"The 33" from director Patricia Riggen tells the story of the 2010 Chilean mining accident that trapped 33 miners 700 meters underground for 69 days.
When the hundred-year-old San Jose copper-and-gold mine collapsed over the heads of the miners, the world watched the events unfold on live television. Their eventual rescue after more than two months of agony cast the miners as the heroes in a drama they had no idea was being played out over their heads.
For the viewer, it is a foregone conclusion that disaster will strike as a truckload of miners enters the flimsy mouth of the mine. It is a matter of when and how, not if. A new miner from Bolivia asks veteran miner Mario Sepulveda if this is the only entrance to the unventilated mine. With lack of safety as an accepted fact of life, Mario answers stoically, “The only way in, the only way out.” By the time the 33 miners have descended into the bowels of the earth, the mine gives way.
It is a miracle that the collapse of tons of debris did not claim a single life. If this were not a true story, it would be a hard-to-believe, feel-good film. But somehow, all the men survived the cave-in and crammed themselves into the “refuge,” a 5-meter-wide space built to hold 30 souls with two or three days’ worth of food. The men made the supplies last for nearly two weeks before they were discovered and extra supplies were sent in through a drilled-in hole.
The film shows how Sepulveda, played by Antonio Banderas, stepped in as the leader of the group. He rationed food and water and helped create unprecedented discipline among the miners, who were in a state of shock and panic. “He is the guy that actually put some order down there and tried to stretch life as much as possible with the possibilities that they had and the resources that were minimal,” Banderas said.
The film is divided into two isolated worlds: The miners’ cavernous surroundings, where hunger and despair give way to feverish prayer and hallucinations, and Camp Hope, a makeshift encampment of desperate families outside the mine’s collapsed entrance.
Maria Segovia, the sister of one of the men, is as central to their rescue above the ground as Sepulveda is inside the mine. Academy Award-winning actress Juliette Binoche plays Maria.
“She was called the mayor of Camp Hope,” Binoche said of Segovia. The actress, who met with the Chilean heroine, called Maria “a force of nature.” She said Segovia was a woman so loud and determined, she commanded media attention as she was calling for action to recover the miners. According to Binoche, while the media's cameras were rolling, Segovia put the government’s feet to the fire and held them to their promise to do all they could to save the trapped men.
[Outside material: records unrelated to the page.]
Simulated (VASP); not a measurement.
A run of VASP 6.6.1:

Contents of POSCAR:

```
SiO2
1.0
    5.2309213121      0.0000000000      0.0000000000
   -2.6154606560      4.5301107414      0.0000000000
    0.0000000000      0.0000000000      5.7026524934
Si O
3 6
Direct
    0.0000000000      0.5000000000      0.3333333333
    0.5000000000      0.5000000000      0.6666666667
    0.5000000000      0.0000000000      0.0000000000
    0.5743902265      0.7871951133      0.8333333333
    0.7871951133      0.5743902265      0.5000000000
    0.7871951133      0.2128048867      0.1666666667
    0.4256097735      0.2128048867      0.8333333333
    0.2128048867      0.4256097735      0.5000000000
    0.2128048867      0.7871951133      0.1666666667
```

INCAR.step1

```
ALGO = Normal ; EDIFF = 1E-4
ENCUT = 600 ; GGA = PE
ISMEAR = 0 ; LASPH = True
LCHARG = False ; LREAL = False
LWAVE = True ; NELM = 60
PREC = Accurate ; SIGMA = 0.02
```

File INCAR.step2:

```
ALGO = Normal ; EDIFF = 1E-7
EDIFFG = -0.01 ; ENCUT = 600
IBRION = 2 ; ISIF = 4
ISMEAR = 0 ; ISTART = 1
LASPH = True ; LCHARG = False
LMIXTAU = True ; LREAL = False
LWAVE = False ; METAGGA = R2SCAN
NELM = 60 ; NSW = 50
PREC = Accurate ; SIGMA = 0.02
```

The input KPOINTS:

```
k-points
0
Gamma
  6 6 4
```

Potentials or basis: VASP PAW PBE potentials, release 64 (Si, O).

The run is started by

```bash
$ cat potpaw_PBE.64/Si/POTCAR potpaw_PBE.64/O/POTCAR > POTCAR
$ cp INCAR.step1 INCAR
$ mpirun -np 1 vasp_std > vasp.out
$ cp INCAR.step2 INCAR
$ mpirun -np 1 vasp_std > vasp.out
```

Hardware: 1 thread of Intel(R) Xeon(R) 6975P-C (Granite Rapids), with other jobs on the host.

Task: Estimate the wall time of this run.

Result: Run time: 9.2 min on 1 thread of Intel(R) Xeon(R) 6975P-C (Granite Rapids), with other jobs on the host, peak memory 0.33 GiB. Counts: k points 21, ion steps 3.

Binoche said of her role: “I had to show in a very short time, few scenes, that the force of these women really made the plan take off and save [their men]."
Hazardous rescue
Pressured by worldwide media coverage, the Chilean government keeps drilling. After 17 days, when the drill finally breaks through to the refuge, the miners attach a note to its edge announcing they are all alive. When the drill returns to the surface, there is cause for celebration, but the men’s rescue is not assured. A dense boulder the size of two Empire State Buildings blocks the drilling process. From this point onward, the film switches focus to the technically grueling and hazardous operation of bringing the men to the surface.
Finally, 69 days after the disaster, all 33 men are elevated to safety, one by one, through a small shaft in a NASA-designed capsule called the Phoenix.
The strength of "The 33" lies neither in its special effects nor its disaster plot, but in the true story. Though the tons of collapsing debris and the human drama inside and outside the mine add tension to the retelling, nothing can match the magnitude of the actual disaster and the international rescue operation five years ago. This is what gives the production gravitas.
However, the movie is short on character development. Aside from Sepulveda and Segovia, we learn very little about the rest of the players.
The film does call international attention to the dangers of mining, pointing out that 12,000 miners die every year around the world. But It also leaves a lot of unanswered questions, such as why the 33 men in the story received no compensation from the government, nor what, if anything, the Chilean government has done to improve mine safety since the accident.
Binoche met with some of the trapped miners during the production. She said many of them, including Sepulveda, were in a bad financial and mental state. She said, “There is no work available and some of the miners cannot work in the mines anymore because they have been traumatized by what happened to them, so, because they don’t have an education, they don’t know what to do.”
As often happens, real life, even the part of life that comes after a Hollywood happy ending, is anything but happy.